When Jesus warned about false prophets he taught that people could know them by their fruits. Because important features of things and people are not always apparent at an observable surface level appearances can be deceiving. False prophets can come in sheep’s clothing but inwardly be ravening wolves. A tree that appears good may be corrupt. But these inner qualities are not directly accessible for us to evaluate, so we need indirect methods. I believe this practice of using indirect methods is generalizable to many areas of knowledge. It may be frustrating to lack direct access to things we want to understand or disappointing to realize that what we thought we knew directly is actually indirectly mediated. But I don’t think we need to be frustrated or disappointed with having to know things in indirect ways. Instead, it’s helpful to realize and accept that this is just how knowledge works and that understanding these indirect methods can help us to be better knowers.

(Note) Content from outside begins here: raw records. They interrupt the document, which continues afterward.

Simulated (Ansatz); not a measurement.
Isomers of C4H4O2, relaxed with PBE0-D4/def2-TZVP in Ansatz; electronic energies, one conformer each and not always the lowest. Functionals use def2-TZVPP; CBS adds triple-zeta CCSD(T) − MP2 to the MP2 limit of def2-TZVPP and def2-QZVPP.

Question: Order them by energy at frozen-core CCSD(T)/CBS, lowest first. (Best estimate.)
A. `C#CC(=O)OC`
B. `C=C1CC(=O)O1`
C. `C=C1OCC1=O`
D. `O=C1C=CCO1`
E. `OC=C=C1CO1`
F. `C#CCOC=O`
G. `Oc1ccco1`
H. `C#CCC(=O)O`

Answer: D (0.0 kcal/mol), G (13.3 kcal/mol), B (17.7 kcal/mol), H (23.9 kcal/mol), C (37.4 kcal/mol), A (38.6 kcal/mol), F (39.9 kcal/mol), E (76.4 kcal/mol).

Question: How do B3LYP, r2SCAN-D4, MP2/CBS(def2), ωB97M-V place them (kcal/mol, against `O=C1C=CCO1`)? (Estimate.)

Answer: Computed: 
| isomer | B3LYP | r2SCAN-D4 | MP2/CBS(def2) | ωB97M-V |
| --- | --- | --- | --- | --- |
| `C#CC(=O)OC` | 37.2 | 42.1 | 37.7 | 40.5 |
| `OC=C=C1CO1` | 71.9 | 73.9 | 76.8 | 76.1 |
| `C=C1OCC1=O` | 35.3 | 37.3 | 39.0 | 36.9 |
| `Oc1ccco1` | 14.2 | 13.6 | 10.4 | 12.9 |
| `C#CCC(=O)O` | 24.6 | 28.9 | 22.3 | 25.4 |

We might imagine that this kind of indirect access to things, knowing things by their fruits, is some kind of low-grade concession appropriate to dubious things like religion but not necessary in the firmer fields of the sciences. But the sciences are no exception and do not bypass indirect methods. In fact indirect methods are especially important in the sciences. Something I admire about scientists is that they have to be very clever to get at their targets of interest. They cannot simply watch nature passively as casual observers and read off its features but must, as Francis Bacon put it, contrive experiments that compel nature to give up its secrets. Scientists are always trying to dig deeper to understand the hidden structures and laws that govern what we observe. Getting at these hidden structures requires some skillful means because they are not the kinds of things that can be seen in the usual way. We have to see them indirectly.

Often the best way to see something unobserved is to correlate it with something more readily observable. Chemistry uses many such analytical methods. Flame color correlates with the presence of certain metals and organic functional groups. Chemists have an array of methods correlating molecular structure to observable responses like infrared absorption (IR spectroscopy), ion magnetic deflection (mass spectrometry), and radiation absorption at different magnetic field strengths (NMR spectroscopy). We might imagine from the ball-and-stick drawings of molecules we see in textbooks that this is something primary, like what scientists first see when they look at molecules. But these are models, simplified representations that help us to think about and summarize experimental findings, even allowing us to ignore the experimental procedures used to generate these pictures. But a more thorough understanding of the science pays attention to our methods of knowing. For example, the analytic methods mentioned make use of theories of bond energy, electric charge, magnetic force, and magnetic field, all of which are necessary for a thorough understanding of organic chemistry. The lines on a spectrum that a device generates are meaningless without these interpretative concepts. Philosophers of science say these things are theory-laden.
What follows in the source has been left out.